Close reading has nothing to do with whether a text is read aloud to students or whether they read it themselves. Doing the reading for kids will not make them stronger readers. The point of having kids read texts with higher Lexiles estimates is not so teachers can practice their reading skills, it is so kids can do so. I think this teacher makes a big mistake reading the text to the kids instead of giving them a chance to make sense of what it says.
This is not an issue of close reading, but of complex text. Those are two separate, but overlapping, issues in Common Core. Students need to learn to deal with text complexity, including learning to read complex language and dealing with the complex ideas. The teacher here seems to recognize that close reading won’t help the kids to read the challenging language of this text, so she does that part of the work for them (she takes challenging language out of the equation by making sure that no one actually has to deal with it). 
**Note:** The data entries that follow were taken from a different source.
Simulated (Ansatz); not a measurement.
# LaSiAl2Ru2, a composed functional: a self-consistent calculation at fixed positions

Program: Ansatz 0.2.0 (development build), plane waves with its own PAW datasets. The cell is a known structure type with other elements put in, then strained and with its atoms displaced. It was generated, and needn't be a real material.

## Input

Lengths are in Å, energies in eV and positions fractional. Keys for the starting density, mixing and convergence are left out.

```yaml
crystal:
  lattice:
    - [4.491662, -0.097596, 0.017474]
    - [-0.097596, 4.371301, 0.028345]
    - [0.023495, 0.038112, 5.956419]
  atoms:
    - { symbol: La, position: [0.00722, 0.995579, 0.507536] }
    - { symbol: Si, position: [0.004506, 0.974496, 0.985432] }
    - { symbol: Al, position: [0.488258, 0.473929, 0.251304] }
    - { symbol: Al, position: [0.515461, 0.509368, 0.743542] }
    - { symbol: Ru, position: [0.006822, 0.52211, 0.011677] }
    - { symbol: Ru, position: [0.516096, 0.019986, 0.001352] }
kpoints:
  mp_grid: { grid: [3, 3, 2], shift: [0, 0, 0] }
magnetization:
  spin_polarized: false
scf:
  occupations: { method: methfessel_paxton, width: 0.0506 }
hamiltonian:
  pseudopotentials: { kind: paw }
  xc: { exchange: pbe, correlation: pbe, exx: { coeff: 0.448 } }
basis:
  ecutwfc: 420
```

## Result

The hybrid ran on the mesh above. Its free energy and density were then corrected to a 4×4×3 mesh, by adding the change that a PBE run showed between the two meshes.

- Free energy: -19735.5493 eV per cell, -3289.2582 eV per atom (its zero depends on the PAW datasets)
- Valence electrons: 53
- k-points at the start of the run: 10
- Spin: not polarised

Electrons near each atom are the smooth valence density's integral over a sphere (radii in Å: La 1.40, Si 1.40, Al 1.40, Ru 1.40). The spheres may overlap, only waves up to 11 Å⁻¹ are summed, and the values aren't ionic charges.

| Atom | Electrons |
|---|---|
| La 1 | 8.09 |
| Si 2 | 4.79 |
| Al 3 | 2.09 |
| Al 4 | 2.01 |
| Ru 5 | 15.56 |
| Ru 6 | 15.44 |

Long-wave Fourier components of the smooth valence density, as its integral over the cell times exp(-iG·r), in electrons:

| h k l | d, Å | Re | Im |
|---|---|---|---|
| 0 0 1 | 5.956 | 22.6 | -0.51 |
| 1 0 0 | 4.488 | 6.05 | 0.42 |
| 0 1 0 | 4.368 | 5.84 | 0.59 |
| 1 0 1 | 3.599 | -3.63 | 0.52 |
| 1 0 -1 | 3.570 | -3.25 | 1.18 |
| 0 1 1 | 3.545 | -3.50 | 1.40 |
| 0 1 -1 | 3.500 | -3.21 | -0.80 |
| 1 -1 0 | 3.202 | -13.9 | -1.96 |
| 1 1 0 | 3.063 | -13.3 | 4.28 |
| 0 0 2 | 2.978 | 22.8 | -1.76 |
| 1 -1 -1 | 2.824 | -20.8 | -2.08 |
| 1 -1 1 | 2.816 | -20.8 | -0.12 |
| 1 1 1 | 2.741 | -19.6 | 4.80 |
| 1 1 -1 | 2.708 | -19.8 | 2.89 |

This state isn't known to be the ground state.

4          4.     Close reading requires multiple readings of a text.
This idea is correct. Going through a complex text more than once is often necessary to figure out what the text says and how it works, or to develop a deeper understanding of it. But, again, there are two ideas operating here. One of them is that reading and rereading is a kind of “try and try again” or “practice makes perfect” idea; if you didn’t get it the first time, maybe you will on a second read. Repeated reading in fluency is kind of like that: a student reads a text aloud making fewer miscues on each rereading.
That’s not a bad thing, and I have no doubt these third-graders will benefit from this kind of thorough attention to the content of this book. This teacher definitely is not just rushing through the text to get it done; it looks to me like these students will come away knowing something about adaptation and that’s a real plus.
However, the rereading that is inherent in close reading requires a bit more than that. It isn’t about doing a better job each time. It’s about doing a different one. Yes, it might take 8-year-olds two or three readings just to come to terms with what a text has to say. But that isn’t the rereading that is central to close reading.
In close reading, now that you understand what a text has to say, you can reread it to determine how it works. For example, how did the illustrations help you to understand what the author meant by adaptation? Or, why do scientists use the term “adaptation” instead of “change”?
The video shows kids rereading to figure out what the main idea and key details of the text were. That’s terrific and this teacher did that well. But that isn’t what we mean by close reading alone isn’t what is meant by close reading, and kids who can only do that with a text will not accomplish the standards.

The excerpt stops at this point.